Rufus Woods / Group launching effort to improve forest health
Friday, November 2, 2012
It is possible to avoid repeated outbreaks of the kinds of fires that charred tens of thousands of acres in North Central Washington and choked the region in smoke, but that will require a radically different approach to managing our forests.
The regime of litigation and conflict that exists today needs to be replaced by a locally focused collaborative effort to find practical solutions to improve forest health.
The good news is that just such an effort will be launched in 2013 based on a model that has been successful in finding balanced solutions to vexing resource challenges throughout the country.
This week, I met with members of the steering committee that are working to set up a Collaborative Forest Landscape Restoration Program. The group includes representatives from Chelan and Okanogan counties, the Colville and Yakama tribes, The Nature Conservancy, the Chelan-Douglas Land Trust and the Wilderness Society.

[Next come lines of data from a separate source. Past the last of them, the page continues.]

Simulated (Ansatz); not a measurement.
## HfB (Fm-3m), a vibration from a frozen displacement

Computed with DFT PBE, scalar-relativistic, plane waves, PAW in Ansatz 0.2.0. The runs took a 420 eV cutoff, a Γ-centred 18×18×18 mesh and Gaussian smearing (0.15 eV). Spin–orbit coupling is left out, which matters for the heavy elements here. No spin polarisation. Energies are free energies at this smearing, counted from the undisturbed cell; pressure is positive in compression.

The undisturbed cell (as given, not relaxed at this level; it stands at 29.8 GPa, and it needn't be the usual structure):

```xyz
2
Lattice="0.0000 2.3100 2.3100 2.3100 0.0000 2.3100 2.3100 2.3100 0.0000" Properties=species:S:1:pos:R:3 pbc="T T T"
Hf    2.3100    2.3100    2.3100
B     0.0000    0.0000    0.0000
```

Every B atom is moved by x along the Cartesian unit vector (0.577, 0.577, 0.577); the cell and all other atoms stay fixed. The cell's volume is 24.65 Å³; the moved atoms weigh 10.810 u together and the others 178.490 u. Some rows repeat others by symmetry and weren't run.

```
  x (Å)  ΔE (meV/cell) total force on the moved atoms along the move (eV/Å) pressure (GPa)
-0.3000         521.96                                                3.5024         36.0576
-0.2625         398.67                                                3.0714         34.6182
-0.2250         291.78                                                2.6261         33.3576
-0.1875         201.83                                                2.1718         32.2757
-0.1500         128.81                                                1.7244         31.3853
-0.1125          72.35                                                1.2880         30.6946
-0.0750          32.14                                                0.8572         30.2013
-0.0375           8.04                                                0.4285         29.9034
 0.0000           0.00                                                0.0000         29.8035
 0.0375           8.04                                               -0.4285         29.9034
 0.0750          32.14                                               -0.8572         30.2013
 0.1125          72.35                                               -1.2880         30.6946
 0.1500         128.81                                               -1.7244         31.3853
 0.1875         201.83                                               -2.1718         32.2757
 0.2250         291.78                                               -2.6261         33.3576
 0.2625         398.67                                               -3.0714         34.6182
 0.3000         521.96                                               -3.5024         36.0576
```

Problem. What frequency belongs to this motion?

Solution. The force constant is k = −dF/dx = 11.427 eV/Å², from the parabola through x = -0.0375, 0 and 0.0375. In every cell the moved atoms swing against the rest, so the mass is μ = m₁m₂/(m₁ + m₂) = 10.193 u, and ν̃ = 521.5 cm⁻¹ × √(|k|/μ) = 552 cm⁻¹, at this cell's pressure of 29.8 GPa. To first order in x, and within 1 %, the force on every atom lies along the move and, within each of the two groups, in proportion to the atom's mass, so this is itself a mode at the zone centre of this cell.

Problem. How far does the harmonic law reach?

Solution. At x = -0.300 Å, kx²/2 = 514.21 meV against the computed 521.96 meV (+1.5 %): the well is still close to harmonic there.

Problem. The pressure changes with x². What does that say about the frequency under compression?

The reality they see is that continuing managing forests as we have recently guarantees we will experience major fire events like those we saw this fall, when more than 75,000 acres were charred in the region at a cost of more than $40 million, not to mention the smoke that choked the Wenatchee Valley for more than three weeks.
We have unhealthy forests that are susceptible to high-intensity fires because of years of fire suppression and a lack of effective management of these lands. Turn the clock back 30 years ago to the heyday of the timber industry and the methods used were unsustainable because of the environmental damage being done.
Since that time, the pendulum has swung dramatically back the other way to the point that we have a barely functioning timber harvesting industry and virtually no mills left to process the wood. Forest fuels have continued to accumulate and there are significant pest issues to boot, creating a forest health crisis. The process of managing the forests has been overwhelmed by political and legal gridlock that has paralyzed the Forest Service.
This has proven that failure to manage the forests is as unsustainable as harvesting too aggressively.
What it will take to find that balance and restore forest health in the non-wilderness areas of the forest is thoughtful use of all the tools available, including prescribed burning and selective logging.
Steering committee member Bud Hover, an Okanogan County commissioner, has seen a similar collaborative effort to restore salmon bring jobs and healthier runs of salmon to the Methow. The work funded by the Upper Columbia Salmon Recovery Board shows that “you can have both salmon and the economy.” That led to a salmon run recovery without sacrificing jobs or damaging agriculture, Hover said.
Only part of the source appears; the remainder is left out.